With the horrors of the recent stabbings in Israel all over social media and newspapers and TV coverage at saturation point since that fateful Friday evening in Paris, had I somehow become desensitised to the likelihood of attack?

In the end, the children went by coach and had a fabulous day, despite spending a little too much time stuck in rush-hour traffic and not enough poring over Egyptian mummies.

All of our children have to wear a high-vis jacket

But, when the trip was over, the questions and the rumbling uncertainty that followed it remained. How vigilant do Jewish schools really need to be? Not only has our school increased its quota of security guards this year but new funding has created a pedestrian and vehicle security lock-in zone with high prison-style railings and staggered entry points that could even test James Bond.

As for trips, our school, like many Jewish schools, operates strict guidelines and has done for a long time.

As well as being accompanied by a dedicated security guard, all the children wear a high visibility jacket without the school name or logo, boys are expected to wear a cap instead of a kippah and their tzitzit -part of the everyday school uniform - must be tucked in. I call it camouflage; others call it blending in.

This vigilance by the school when it comes to protecting our children is impressive and designed to reassure. But, in the light of Paris and the current severe national threat level, is this no longer enough?

Are we now meant to chaperone our children in and out of our security-gated school premises on private coaches for fear a trip on public transport could expose them to too much risk? It is a worry that even the schools themselves aren't sure about, the coach in our case is only laid on at the insistence of parents, not of the school.

''After incidents like Paris it is only natural that parents will worry that it might mark the beginning of a new terrorist campaign or encourage a copycat incident in this country and be fearful of sending their children on public transport,'' says Mark Gardner, Director of Communications at Community Security Trust (CST). ''On the Saturday night after the Paris attacks, we sent a security advisory notice to every Jewish school after a discussion with the police and government to explain there was no evidence of a higher threat to Jews at this time, but it is up to each school to make their own risk assessment. Would CST have complained if children were going on school trips by tube? No. But it's up to the school to adapt its plans according to the reaction of the parents and going by coach is likely to be more secure than public transport."

So, in terms of security, it seems our school's decision to alter the children's travel plans at the last minute was a reasonable one to make, especially in the light of the three-day lock-down continuing in Brussels as I write, with its metro, shopping centres and public buildings closed.

Still, I can't help but think of all those Parisians sitting in their coffee shops after the attacks, brazenly drinking their café au laits and puffing on their Gauloises, their chins set to stubborn as they talked of defiance and the terrorists' inability to alter their way of life.

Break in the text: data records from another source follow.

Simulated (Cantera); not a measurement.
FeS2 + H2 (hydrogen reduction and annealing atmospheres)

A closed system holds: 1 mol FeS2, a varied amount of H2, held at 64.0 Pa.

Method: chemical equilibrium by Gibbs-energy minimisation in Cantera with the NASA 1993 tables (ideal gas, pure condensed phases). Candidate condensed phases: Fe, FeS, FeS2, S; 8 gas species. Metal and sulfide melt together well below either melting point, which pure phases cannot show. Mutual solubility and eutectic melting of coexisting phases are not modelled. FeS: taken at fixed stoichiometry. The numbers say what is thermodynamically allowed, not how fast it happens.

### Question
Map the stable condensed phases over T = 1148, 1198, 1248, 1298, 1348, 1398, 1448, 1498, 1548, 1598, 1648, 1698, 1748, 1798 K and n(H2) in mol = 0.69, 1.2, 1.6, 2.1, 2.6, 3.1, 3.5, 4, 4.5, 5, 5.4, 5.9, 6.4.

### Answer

To hide and be afraid is to let them win, was their overriding message.

And yet our reaction, albeit based on threats and acts of terror against the Jewish community worldwide that pre-date Paris, seems grounded more in fear.

Perhaps that is simply our inheritance; to kvetch about security for our children on school trips at the same time as deciding how many chocolate biscuits to put in their lunchbox. We get on with our lives but we worry; nothing new there.